Biden bristles at Obama third term comparisons

After waiting months for former President Barack Obama’s endorsement, President-elect Joe Biden is now distancing himself from his old boss.

Biden poaching Obama administration national security and foreign policy personnel prompted concerns that Biden’s White House would be a third-term extension of the last Democratic one.

But Biden, Obama’s two-term vice president and Delaware’s 36-year senator, was adamant, during his first interview as the incoming commander in chief, that will not be the case.

“This is not a third Obama term because there’s — we face a totally different world than we faced in the Obama-Biden administration,” Biden told NBC Tuesday.

He argued President Trump’s foreign posture had upended the world stage.

“It’s become America first. It’s been America alone,” he said. “That’s why I found people who, who joined the administration in key points that represent the spectrum of the American people, as well as the spectrum of the Democratic Party.”

For Tom Cochran, a partner at public affairs firm 720 Strategies and an Obama State Department alumnus, Biden shouldn’t be so defensive regarding the attacks.

“What’s wrong with being an extension of the Obama foreign policy team? Don’t we want people with experience in high-profile positions? I would argue, ‘Yes, more than ever,'” he told the Washington Examiner.

Biden this week unveiled his national security and foreign policy team, heralding a return to technocratic governing.

His picks include longtime aides, such as Secretary of State-designate Tony Blinken and national security adviser appointee Jake Sullivan. They also include career officials, such as Department of Homeland Security Secretary-designate Alejandro Mayorkas, Director of National Intelligence nominee Avril Haines, and United Nations Ambassador-designate Linda Thomas-Greenfield. He even tapped former Senate colleague, 2004 Democratic standard-bearer, and ex-chief diplomat John Kerry as his top international climate change envoy.

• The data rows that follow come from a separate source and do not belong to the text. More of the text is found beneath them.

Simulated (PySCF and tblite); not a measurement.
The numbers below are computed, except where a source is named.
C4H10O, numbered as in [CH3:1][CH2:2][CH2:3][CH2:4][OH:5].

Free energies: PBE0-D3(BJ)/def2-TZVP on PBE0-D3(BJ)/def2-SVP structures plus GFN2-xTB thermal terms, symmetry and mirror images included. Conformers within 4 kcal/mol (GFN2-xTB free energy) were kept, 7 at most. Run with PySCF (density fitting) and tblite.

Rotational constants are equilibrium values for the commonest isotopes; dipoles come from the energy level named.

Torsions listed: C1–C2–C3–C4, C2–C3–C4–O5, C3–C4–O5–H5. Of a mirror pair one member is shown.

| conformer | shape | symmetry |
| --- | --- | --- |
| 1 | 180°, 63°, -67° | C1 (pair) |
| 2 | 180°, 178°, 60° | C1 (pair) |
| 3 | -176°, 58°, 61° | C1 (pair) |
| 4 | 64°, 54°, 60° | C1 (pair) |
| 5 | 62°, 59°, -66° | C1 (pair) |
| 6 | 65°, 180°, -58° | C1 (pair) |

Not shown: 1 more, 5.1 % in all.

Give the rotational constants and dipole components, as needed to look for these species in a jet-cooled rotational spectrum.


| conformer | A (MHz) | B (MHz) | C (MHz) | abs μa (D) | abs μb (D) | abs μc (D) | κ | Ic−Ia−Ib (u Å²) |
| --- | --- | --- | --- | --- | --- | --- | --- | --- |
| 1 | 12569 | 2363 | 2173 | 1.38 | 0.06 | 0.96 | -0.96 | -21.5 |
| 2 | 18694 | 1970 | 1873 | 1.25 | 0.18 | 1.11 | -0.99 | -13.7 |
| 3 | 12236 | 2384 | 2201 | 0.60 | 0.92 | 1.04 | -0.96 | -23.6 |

But the comparison between his cast of characters and Obama’s seemed to play on his mind, referencing the similarities when he introduced them to the country.

During his announcement address, he promised they would “reimagine American foreign policy and national security for the next generation.” Yet, he tried to balance that approach with touting their records in their respective fields.

“While this team has unmatched experience and accomplishments, they also reflect the idea that we cannot meet these challenges with old thinking or unchanged habits,” he said in Wilmington, Delaware. “Experience and leadership. Fresh thinking and perspective. And, an unrelenting belief in the promise of America.”

Former Obama-era European Union Ambassador Anthony Gardner preemptively pushed back on the assumption during a post-election European University Institute appearance.

“This is not going to be Obama 3.0. No one is naive enough to believe that we can wind back the clock and that Donald Trump never existed, that Trumpism will go away, because, very much, Trumpism will be around,” he said.

“If we fail together with our allies, particularly with the EU, in moving forward on a number of areas,” Gardner added, “then I fear that we will be back to a more virulent form of demagogy populism in four years, whether it’s Donald Trump 2.0 or Ivanka 1.0.”

Although Biden’s tenure as Obama’s No. 2 helped him earn the trust of black Democrats, it’s dogged him when it comes to certain policies, including immigration.

Just as more liberal Democrats are now upping their criticism of him over his Obama connection, more centrist primary rivals, such as former South Bend, Indiana, Mayor Pete Buttigieg, deployed the same tactic before the Iowa caucuses.

“My point is I see it as moving on from what we started,” Biden said in response at the time.

Biden’s past is a relatively unique problem in White House politics.

While Franklin Roosevelt is the only president to have served more than two terms, Martin Van Buren, Richard Nixon, and George H.W. Bush were previously the only understudies promoted in their own right. Theodore Roosevelt, Calvin Coolidge, Harry Truman, Lyndon Johnson, and others were elected after inheriting the office from a dead predecessor. Several others won their party’s nomination while vice president but weren’t able to ascend to the Oval Office, including Richard Nixon in 1960, Hubert Humphrey, Walter Mondale, and Al Gore.